Disentangling timescales of terrestrial water storage variability

Understanding regional terrestrial water storage (TWS) is essential for efficiently managing water resources in a warming climate. The nearly twenty years of observations from GRACE/GRACE-FO missions have enabled unprecedented investigation into the spatiotemporal variability of TWS. However, it remains unclear to what extent regional TWS trends are persistent fingerprints of anthropogenic warming or natural variability in the Earth system. In particular, ambiguity arises in the potential aliasing of quasi-periodic processes operating on interannual to decadal timescales into observed decadal trends.

To alleviate this ambiguity, we leverage additional datasets that extend the TWS record in time: two statistical reconstructions of GRACE/GRACE-FO that extend the observed time-series into the past, and the suite of modeling results contained in the Community Earth System Model 2 Large Ensemble (LENS) Project. After establishing that these additional data reflect the observed variability, we assess the impact of record length on regional trends. Specifically, we address two questions:

1) Is the magnitude of observed trends anomalous relative to longer record lengths?

2) How does the dominant timescale of variability change as a function of record length and dataset?

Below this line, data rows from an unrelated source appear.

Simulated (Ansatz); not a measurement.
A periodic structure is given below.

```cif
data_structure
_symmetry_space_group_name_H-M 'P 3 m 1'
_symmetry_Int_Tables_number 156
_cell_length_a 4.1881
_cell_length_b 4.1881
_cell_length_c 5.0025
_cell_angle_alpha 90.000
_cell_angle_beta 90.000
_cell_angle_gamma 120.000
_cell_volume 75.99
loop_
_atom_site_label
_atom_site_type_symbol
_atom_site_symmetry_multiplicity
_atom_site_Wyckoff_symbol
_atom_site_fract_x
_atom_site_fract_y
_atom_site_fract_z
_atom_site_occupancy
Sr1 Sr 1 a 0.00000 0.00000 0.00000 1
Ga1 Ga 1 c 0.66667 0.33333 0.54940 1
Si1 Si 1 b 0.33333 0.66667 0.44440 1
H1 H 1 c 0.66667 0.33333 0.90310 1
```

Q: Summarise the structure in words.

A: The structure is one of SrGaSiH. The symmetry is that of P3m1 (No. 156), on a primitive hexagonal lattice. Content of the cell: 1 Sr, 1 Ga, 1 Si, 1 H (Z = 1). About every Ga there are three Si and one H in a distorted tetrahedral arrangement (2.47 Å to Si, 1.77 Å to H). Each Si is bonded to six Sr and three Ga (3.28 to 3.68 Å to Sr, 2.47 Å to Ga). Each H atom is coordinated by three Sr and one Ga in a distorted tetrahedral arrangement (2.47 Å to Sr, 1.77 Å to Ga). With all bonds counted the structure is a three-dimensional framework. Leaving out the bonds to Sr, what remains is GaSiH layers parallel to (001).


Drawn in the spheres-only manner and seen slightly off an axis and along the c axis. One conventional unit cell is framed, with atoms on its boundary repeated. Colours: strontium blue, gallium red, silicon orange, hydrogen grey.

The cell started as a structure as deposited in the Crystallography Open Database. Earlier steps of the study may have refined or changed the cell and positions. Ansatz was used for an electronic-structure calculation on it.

Preliminary findings suggest that in most locations around the world, the magnitude of regional trends observed by GRACE/GRACE-FO are high compared to the reconstructions. In much of the Amazon, Central Africa, Southeast Asia, and India, the LENS dataset also shows lower variability than the observations. With spectral analysis, we find that much of these regions are dominated by interannual periodicities. Regression against climate indices gives further evidence that interannual periodicities are more important than decadal in explaining TWS variability. Such results suggest that the strong ENSO events in 2010-2011 and 2015-2016 were an important component of observed regional trends and that further observations are needed to disentangle climate variability from secular change.

© 2022. California Institute of Technology. Government sponsorship acknowledged.